Charles and David Koch, the billionaire brothers who fund a number of extreme right-wing organizations and are major contributors to the tea party and bankrollers for host of anti-worker state ballot initiatives and legislation, now have their sights set on building a major media empire.
They are expected to make a $600 million-plus bid to purchase the Tribune Co. and its eight regional newspapers, including the Los Angeles Times, the Chicago Tribune, The Baltimore Sun, the Orlando Sentinel and the Hartford Courant, and more than 20 TV stations like WGN in Chicago and KTLA Channel 5 in Los Angeles.
With the Tribune Co. emerging from bankruptcy, the investment firms that own media conglomerate are seeking buyers.
Journalists, workers and community groups are raising concerns about the possible purchase, and the Kochs turning these independent news outlets into mouthpieces for their extremist agenda.
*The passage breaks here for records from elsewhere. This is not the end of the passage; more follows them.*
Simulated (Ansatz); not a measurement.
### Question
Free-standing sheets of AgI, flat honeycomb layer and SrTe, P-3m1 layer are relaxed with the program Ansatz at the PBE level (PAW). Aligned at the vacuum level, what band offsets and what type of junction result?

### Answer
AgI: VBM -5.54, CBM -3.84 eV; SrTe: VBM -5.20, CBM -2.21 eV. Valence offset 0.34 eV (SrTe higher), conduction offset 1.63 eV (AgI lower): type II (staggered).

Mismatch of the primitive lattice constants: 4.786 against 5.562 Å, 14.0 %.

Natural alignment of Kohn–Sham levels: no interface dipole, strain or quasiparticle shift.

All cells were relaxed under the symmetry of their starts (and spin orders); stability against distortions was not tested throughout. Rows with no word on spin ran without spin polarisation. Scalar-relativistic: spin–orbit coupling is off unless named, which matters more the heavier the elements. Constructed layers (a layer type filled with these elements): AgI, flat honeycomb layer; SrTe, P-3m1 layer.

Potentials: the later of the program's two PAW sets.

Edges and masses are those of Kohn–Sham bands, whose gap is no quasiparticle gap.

The Los Angeles County Federation of Labor will rally Tuesday, May 14, outside the offices of Oaktree Capital Management, which has a significant ownership stake in the Tribune Co., along with managing a number of public employee and union pension funds.
The Koch brothers were major funders of last fall’s Prop. 32 failed ballot initiative in California to silence working families.
The Newspaper Guild-CWA has called on the Tribune Co. to make a pledge that they’ll only sell to a buyer that will protect the objectivity of the news product by making a public commitment to doing so.
Great papers publish credible, trusted journalism online and on the printed page. Whoever comes to own these mastheads needs to understand that protecting newsrooms from ideological taint is no small thing. The future of American journalism depends on the ability to print truth, not opinion.
Last month, The New York Times reported that a recent gathering of super-wealthy, like-minded extreme conservatives, the Koch’s “laid out a three-pronged 10-year strategy” to win their far-right agenda.
The first two pieces of the strategy—educating grass-roots activists and influencing politics—were not surprising, given the money they have given to policy institutes and political action groups. But the third one was: media.
Clarence Page, a top Chicago Tribune columnist, who said he would oppose a takeover of the paper by David and Charles Koch because of “the fact that they seem to be coming in upfront with the idea of using a major news media as a vehicle for their political voice.”
Read more reactions from Tribune Co. journalists.
BTW, Rush Limbaugh and most current right-wing media talkers and news outlets are reacting with glee that the Kochs might take over the Tribune operations and silence the papers’ and other outlets’ independent voices.